That’s when the sound of huge earth moving equipment will fill the spring air southeast of the Airport Way and 120 Bypass interchange to mark the first time in nearly five years a non-age restricted residential developer has been able to create new lots by putting in the streets, sewer and water lines, and other infrastructure.

Florsheim Homes - which is marking the grand opening of two new models at Valley Blossom this weekend with 25 of 36 available homes already sold - is planning on putting in the infrastructure for another 44 lots.

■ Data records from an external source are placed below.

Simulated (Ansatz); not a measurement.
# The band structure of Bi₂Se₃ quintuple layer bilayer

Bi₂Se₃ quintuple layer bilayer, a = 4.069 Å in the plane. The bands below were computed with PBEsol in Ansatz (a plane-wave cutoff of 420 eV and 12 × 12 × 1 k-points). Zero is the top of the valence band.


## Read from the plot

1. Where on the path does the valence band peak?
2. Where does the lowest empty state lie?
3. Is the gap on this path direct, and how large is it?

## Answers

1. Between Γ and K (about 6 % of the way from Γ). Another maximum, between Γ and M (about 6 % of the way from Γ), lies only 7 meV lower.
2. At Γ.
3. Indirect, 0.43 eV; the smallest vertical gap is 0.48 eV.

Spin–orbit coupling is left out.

It doesn’t mean, though, that the housing market is out of the woods even though Manteca has scored three straight years with 300 plus new homes built and sold annually while larger neighboring cities such as Stockton have only done a fourth of that amount. In 2009, Manteca built and sold 304 new homes while Modesto managed to sell just eight new homes.

What it does mean that builders such as Florsheim Homes are now able to compete with the foreclosure market that has effectively driven prices down the median resale housing price in Manteca 57 percent from the peak of $413,000 in 2006 until it hit bottom in 2009 at $178,000. The median resale price rebounded by $7,000 in 2010 to reach $185,000.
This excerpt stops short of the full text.